Strategies

0

By EDVARD PETTERSSON

Staff Reporter

Wall Street’s frenzy for Internet stocks is already having an impact at local business schools, where many recent graduates have been lured by the equity stakes being offered by soon-to-be-public start-ups.

The Anderson School at UCLA reported that 22 percent of this year’s graduating MBA class has either accepted or is looking for a position with a high-tech company. That’s double the number from previous years.

At USC’s Marshall School of Business, 10 percent of this year’s graduating class has opted for jobs at high-tech firms, mostly small e-commerce start-up companies.

Tom Kozicki, executive director of MBA Career Services at the Marshall School, said this is the first year the school has seen a large number of graduates choose start-up companies.

“They are attracted by the opportunity to have equity in the company, and they are willing to take the risk that this will pay off,” Kozicki said.
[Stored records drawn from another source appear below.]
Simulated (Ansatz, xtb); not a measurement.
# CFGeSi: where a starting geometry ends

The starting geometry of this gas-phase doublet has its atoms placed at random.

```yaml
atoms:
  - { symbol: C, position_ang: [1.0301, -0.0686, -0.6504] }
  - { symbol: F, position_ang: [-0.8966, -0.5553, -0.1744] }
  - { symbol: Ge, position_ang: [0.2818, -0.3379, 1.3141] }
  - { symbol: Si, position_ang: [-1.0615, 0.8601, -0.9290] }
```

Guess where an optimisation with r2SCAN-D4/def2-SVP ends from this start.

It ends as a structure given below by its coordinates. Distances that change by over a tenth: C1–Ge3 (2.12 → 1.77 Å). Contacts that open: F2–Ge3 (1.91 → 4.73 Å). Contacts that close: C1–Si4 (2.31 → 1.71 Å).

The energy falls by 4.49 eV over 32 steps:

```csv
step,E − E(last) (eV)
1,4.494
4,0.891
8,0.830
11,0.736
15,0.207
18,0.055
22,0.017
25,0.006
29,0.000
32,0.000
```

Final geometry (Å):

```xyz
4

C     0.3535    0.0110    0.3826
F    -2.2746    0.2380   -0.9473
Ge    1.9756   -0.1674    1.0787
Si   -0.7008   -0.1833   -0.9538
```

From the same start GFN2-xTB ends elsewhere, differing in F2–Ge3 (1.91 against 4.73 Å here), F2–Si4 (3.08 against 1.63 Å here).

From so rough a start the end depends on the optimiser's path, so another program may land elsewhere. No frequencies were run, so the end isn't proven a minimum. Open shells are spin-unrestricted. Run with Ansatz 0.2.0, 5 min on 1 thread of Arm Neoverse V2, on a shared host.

Part of that risk means accepting jobs that pay much less than can be made at a consulting firm or other more-traditional MBA employer, on the off chance that they’ll hit the jackpot further down the road.

“I’m making $30,000 less a year than I could have,” said David Ross, a recent Marshall School graduate, who took a job at Internet Wire in Marina del Rey. “I had five job offers from consulting firms, but this is what I want to do.”

While the prospect of future riches is undoubtedly a draw, Ross and other MBA graduates speak of additional inducements, such as the excitement of working for a small, entrepreneurial organization.

That was an important factor for Zuzka Polishook, an Anderson School student who will be graduating this month and who has accepted a position at Cooking.com, a Santa Monica-based e-commerce start-up.

“I don’t know about the money, but it is definitely hip and exciting,” she said. “I wanted to work at a small start-up company, where I can make an immediate impact. When I worked at large corporations, I didn’t see the impact of my work, or only in a very delayed way.”

Ross, who worked at Ernst & Young LLP last summer, agrees that there is no comparison between working at a large firm and a start-up. “At E & Y;, I didn’t see the CEO, but here the CEO is standing in the same room with me,” he said. “We are building a company, and every day we decide what we need to do and then we go ahead and do it.”

Although the average starting salary at Internet companies is not much lower than that at finance and consulting firms, Internet companies typically don’t offer the same bonuses as those firms, according to Alysa Polkes, director of the Anderson School Career Management Center.

New recruits at consulting firms and investment banks can expect as much as an additional $60,000 in sign-on and first-year bonuses, which can bring their total first-year compensation into the $130,000 to $140,000 range.

First-year salaries for recruits at start-up companies vary enormously, according to Kozicki. They can be as low as $45,000, though typically they are more in the $65,000 neighborhood.

Still, an equity stake in an Internet start-up, in lieu of a sign-on bonus, may be a good investment given the history of record-shattering IPOs by many Internet companies.

Start-up companies, unlike large, established firms, don’t recruit on campus, but interested MBAs tend to find their own way to the companies they want to work for, said Polkes. In fact, many students start working for start-up companies before they finish their MBAs.

Polishook, for example, said she worked at Cooking.com as a summer intern and as a part-time employee before being hired full time.

“Many students realize that the window of opportunity to get involved in an Internet company is small,” Polkes said. “The chance to get in on the ground floor may not exist a year from now.”

The strong appeal of start-up companies presents a challenge for consulting and other firms that compete for MBAs fresh out of business school.

“Over the last five years, consulting firms were very hot, and there were lots of opportunities there for students,” said Polkes. “Salary alone is not going to attract more students to consulting firms now, because the opportunities that attract students to high-tech firms do not exist at consulting firms.”

Nonetheless, Doug Fauth, campus recruiting manager for Ernst & Young, says he isn’t concerned. Though acknowledging that start-ups are providing a new degree of competition, he says the cream of the MBA crop is still opting for more traditional careers.

“The number of MBAs we hired from USC and UCLA actually went up this year,” he said. “Ninety percent of our hiring is done in the fall, when you can get the best and the brightest students. When smaller companies do their hiring, in the spring and summer, we don’t feel they get the best people that are out there.”